Anyway, this one’s about another positively absurd customer from my days at Family Video, which was the larger of two video stores I worked at and also the one that seemed not to give two shits about labor laws.
You can’t really prepare for bad customers, even though you want to try.
Guertz was one of those that I wish I’d been warned about, but in hindsight I am thankful to have been working with Bruce the first time I met him. He was an overweight guy in his mid-to-late 30’s, if I had to guess, and he had a curly mullet haircut and a leather jacket straight out of the late 1980’s. Guertz was quiet at first, relatively unassuming, and I didn’t pay him any mind when he came into the store other than to note that he smelled pretty strongly of cat piss.
The first time I encountered Guertz, it was a Friday night and we were practically slammed. I think I was trying to run a stack of recently returned movies out to the floor when he cornered me.
“H-hey,” he said, “You got any Halloween movies in?”
“Uh, I can check,” I replied, gesturing to the stack of DVDs in my hand. “Just let me finish with these and I’ll look in the computer for you.”
By the time I finished running the movies out, I went up to the computers and—thankful for a lull in customers—started to look to see what was in stock. Bruce stopped me.
“Hey,” he said, Don’t waste your time. Guertz isn’t gonna rent shit.”
“What? Why?”
Bruce nudged me aside and pulled up Guertz’s info on the computer. He was a regular customer, or at least he had been, up to the point where he didn’t bring back movies totaling upwards of $90.00 for a bunch of pornography that had never been returned. And these weren’t just run-of-the-mill late fees. These were “purge” fees, dollar amounts that couldn’t be negotiated down. Not only would Guertz not be renting anything tonight, he probably wouldn’t be renting anything for the rest of his life.
“He comes in all the time and bothers us,” Bruce said. “Try not to get wrapped up in a conversation with him. It’s not worth it.”
Right on cue, Guertz approached the counter like he had business. “H-hey,” he said, “d-did you find those Halloween movies for me? I like those Halloween movies. That M-Michael Myers? He’s pure evil.”
Bruce rolled his eyes, but because we had a decent number of customers in the store there was no way he could be as short with Guertz as he wanted to be.
“Hey, man,” I said, “I don’t think we have any in stock.” I chose diplomacy, cognizant of my experiences being accused of highway robbery a week prior.
“Are y-you s-sure?” he asked.
“Yeah,” I replied. “And besides, you owe too much. You have to pay your purge fees first.”
“Th-they told me I could pay on them,” Guertz protested.
“Nah, man. Gotta pay them all at once. That’s the rule.” I was already learning the ropes. Learning how to be stern.
“That ain’t f-fair,” Guertz said. He skulked away, disappearing in between the racks. Eventually he left, but not before protesting once more and trying to strike up a conversation with another customer about the moral depravities of Michael Myers.
Bruce came up beside me and laughed. “That’s what you have to do, man. Just be a hard-ass about it.”

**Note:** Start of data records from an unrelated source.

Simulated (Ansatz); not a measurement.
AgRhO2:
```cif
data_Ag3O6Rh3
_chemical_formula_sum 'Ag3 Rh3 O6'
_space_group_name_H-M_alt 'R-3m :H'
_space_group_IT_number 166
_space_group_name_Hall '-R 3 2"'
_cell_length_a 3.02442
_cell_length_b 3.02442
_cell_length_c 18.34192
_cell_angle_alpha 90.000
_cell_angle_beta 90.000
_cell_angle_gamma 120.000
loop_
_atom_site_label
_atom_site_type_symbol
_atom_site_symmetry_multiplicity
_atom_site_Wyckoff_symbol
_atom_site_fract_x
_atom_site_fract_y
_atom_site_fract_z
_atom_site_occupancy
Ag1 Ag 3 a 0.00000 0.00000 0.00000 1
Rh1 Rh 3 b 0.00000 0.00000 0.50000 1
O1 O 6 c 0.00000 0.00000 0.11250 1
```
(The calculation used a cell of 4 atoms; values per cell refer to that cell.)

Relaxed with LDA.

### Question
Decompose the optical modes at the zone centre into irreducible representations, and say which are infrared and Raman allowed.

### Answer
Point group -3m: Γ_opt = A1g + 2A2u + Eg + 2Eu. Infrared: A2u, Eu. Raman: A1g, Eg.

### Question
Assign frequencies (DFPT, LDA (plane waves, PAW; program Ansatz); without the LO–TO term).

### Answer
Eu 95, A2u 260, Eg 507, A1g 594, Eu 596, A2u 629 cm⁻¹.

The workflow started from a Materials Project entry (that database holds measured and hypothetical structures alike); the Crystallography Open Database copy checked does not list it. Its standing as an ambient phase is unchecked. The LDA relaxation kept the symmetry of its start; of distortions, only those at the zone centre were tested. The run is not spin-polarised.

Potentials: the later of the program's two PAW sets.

I’d like to think that Guertz’s decision to slink off into an emptier part of the store was a sign that he wouldn’t bother us again, but—as Bruce predicted—he came back again and again. His appearances were sporadic, but they always happened at the worst moments possible, like when we had a crowd of customers in line and couldn’t really stop to answer his inane questions. Sometimes he’d pop in about 40 minutes before close, refusing to leave until we answered why we wouldn’t let him rent, where in the store he could find his favorite movies (that we wouldn’t let him take home), and—at one occasion—if we had a favorite porn star.
This last question was particularly galling because, even if we felt like having the conversation, we sure as hell wouldn’t have it with Guertz.
One night he came in extremely close to closing time—like ten minutes prior—and just wouldn’t take the hint that we didn’t have time for his shit. He went through the normal routine, asking about Halloween, bugging the other few customers (especially some of the women), trying to surreptitiously creep back to the porn corner to ogle the uncensored covers.
Bruce nearly snapped.
“Get out,” he said. “Just get the hell out. We’re closed.”
“Wh-what? No way,” Guertz said. “I still have a few minutes!”
“You’re not gonna spend any money, get the fuck out.”
Guertz left under protest, of course. But he left just the same.
We followed this routine over and over again throughout the next couple of years until I left the company, and I am regularly thankful to not have to have interactions with him—or customers of a similar ilk—anymore.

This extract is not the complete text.